To be sure, index investors are free riders. They do receive the benefits that result from active trading without bearing the costs. But free riding on price signals provided by others is hardly a flaw of the capitalist system; it is an essential feature of that system. In a free-market economy we all benefit from relying on a set of market prices that are determined by others.
It is true that as indexing continues to grow, there may well be a growing concentration of ownership among the index-providers, and they will have increased influence in proxy voting. They must use their votes to ensure that companies act in the best interests of shareholders. In my own experience as a longtime director of Vanguard Group—the pioneers and leaders of the index fund revolution, with over $7.5 trillion under management—there was never an instance where a vote was made that would encourage anticompetitive behavior. I know of no examples where index funds have used their votes to collude in an attempt to cartelize any industry.
There is simply no evidence that anticompetitive practices have actually been encouraged by giants such as BlackRock, Vanguard, and State Street because of their common ownership of all the major companies in an industry. Nor would it be in their interest to do so. The same investment companies control a sizable portion of the common stock of every major company in the market. Perhaps banding together to encourage the airline companies to raise their prices would benefit their holdings of airline stocks. But this would mean higher costs for all the other companies in their portfolio that depend on the airlines to facilitate business travel. Index funds have no incentive to favor one industry over another. Indeed, since index funds have encouraged managements to adopt compensation systems based on relative rather than absolute performance, they have explicitly promoted vigorous competition among the firms in every industry.

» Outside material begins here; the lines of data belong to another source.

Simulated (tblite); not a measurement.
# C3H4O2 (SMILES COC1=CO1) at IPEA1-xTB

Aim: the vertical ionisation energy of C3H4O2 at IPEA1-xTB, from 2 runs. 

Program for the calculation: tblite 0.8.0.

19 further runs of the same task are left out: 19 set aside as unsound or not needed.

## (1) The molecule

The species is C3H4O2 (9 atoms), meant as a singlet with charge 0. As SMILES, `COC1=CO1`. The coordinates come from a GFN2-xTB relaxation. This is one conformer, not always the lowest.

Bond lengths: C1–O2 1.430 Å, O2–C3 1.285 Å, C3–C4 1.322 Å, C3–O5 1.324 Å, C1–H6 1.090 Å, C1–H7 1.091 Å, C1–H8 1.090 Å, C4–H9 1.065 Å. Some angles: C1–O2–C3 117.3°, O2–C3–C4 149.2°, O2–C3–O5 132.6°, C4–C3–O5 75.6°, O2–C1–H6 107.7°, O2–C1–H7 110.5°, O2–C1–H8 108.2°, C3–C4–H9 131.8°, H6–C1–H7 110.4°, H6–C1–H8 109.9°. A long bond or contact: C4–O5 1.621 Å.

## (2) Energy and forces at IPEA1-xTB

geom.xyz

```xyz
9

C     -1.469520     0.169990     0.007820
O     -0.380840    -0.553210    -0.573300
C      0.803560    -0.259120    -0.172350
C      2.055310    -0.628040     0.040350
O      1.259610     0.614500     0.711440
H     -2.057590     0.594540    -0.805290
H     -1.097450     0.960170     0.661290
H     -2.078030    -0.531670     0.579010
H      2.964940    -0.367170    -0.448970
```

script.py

Index funds have been of enormous benefit for individual investors. Competition has driven the cost of broad-based index funds essentially to zero. Individuals can now save for retirement far more efficiently than before. Indexing has transformed the investing experience of millions of investors. It has helped them save for retirement and meet their other investment goals by providing efficient instruments that can be used to build diversified portfolios. It is my hope that this book will encourage even further growth in the use of index funds. They represent an unambiguous benefit for society.